Fraudsters steal ₦134 billion from banks, customers in six years, says CBN – THISAGE

By Ayo Kehinde

According to the Central Bank of Nigeria, banks and their customers collectively lost ₦134.48 billion to fraud between 2020 and 2025, underscoring growing security challenges within Nigeria’s rapidly expanding digital payments ecosystem.

Data contained in the CBN’s Nigeria Payments System Vision 2028 showed that fraud attempts during the six-year period amounted to ₦187.79 billion, while actual losses amounted to ₦134.48 billion.

The losses affect multiple payment channels, including over-the-counter transactions, ATMs, checks, e-commerce platforms, internet banking, mobile banking, point-of-sale terminals, web channels and other electronic payment platforms.

An analysis of the data revealed a steady increase in fraud losses from ₦11.61 billion in 2020 to ₦12.77 billion in 2021 and ₦14.32 billion in 2022.

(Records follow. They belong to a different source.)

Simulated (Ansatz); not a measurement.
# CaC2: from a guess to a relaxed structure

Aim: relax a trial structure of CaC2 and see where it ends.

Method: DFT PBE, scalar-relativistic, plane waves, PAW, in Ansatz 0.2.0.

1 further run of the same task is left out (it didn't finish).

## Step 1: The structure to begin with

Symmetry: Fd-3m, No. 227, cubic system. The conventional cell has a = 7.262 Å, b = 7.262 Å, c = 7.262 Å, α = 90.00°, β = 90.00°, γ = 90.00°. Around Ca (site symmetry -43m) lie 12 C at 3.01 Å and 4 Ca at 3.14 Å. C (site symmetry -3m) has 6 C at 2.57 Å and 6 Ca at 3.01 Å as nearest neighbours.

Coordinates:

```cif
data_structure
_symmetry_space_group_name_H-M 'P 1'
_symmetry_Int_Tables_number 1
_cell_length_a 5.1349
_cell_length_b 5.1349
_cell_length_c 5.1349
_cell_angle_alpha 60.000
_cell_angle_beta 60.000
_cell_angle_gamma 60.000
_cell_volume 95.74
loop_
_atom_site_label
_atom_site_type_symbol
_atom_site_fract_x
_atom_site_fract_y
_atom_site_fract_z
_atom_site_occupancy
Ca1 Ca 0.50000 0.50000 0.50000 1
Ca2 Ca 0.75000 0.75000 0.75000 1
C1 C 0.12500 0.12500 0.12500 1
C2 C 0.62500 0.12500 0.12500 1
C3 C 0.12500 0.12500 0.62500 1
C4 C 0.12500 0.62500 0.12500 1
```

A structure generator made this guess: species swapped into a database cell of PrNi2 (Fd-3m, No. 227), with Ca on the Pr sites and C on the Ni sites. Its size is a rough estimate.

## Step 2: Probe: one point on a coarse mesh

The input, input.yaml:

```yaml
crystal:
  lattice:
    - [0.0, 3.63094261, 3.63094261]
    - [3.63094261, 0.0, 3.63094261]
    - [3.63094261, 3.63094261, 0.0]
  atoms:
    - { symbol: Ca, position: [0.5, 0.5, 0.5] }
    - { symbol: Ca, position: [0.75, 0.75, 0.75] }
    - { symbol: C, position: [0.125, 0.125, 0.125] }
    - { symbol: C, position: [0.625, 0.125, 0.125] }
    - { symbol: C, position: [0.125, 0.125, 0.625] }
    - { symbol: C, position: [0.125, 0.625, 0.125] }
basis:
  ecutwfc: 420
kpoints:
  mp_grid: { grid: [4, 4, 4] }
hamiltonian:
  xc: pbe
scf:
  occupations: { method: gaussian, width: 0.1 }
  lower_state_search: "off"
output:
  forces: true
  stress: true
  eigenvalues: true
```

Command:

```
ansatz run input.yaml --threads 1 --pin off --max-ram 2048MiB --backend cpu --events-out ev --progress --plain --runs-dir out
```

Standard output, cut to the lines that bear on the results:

Losses rose further to ₦17.67 billion in 2023 before reaching a record ₦52.26 billion in 2024, representing almost 39% of the total amount lost during the six-year period.

Fraud attempts also followed an upward trend, rising from ₦13.26 billion in 2020 to ₦14.48 billion in 2021, ₦16.41 billion in 2022 and ₦19.72 billion in 2023 before jumping sharply to ₦86.36 billion in 2024. However, both fraud attempts and actual losses decreased in 2025. to ₦37.57 billion and ₦25.85 billion, respectively.

The apex bank attributed the sharp increase in losses recorded in 2024 largely to a major case of internal fraud totaling ₦30 billion.

According to the report, fraud volumes across Internet banking, mobile and POS channels decreased, but overall losses increased by 196% due to a single large-scale incident. Web fraud incidents also increased by 169% during the year.

The CBN noted that the trend highlighted how a major fraud event could significantly distort industry-wide loss data, despite improvements in several digital payment channels.

Despite the persistent threat, the regulator said losses due to fraud fell by 51% in 2025, reflecting the impact of tougher regulations, stronger industry collaboration, improved monitoring systems and improved fraud prevention measures across the financial sector.

The findings come amid the rapid growth of electronic payments, fintech adoption and digital financial services across Nigeria, developments which the CBN says require stronger cybersecurity frameworks, consumer protection measures and more robust fraud monitoring systems.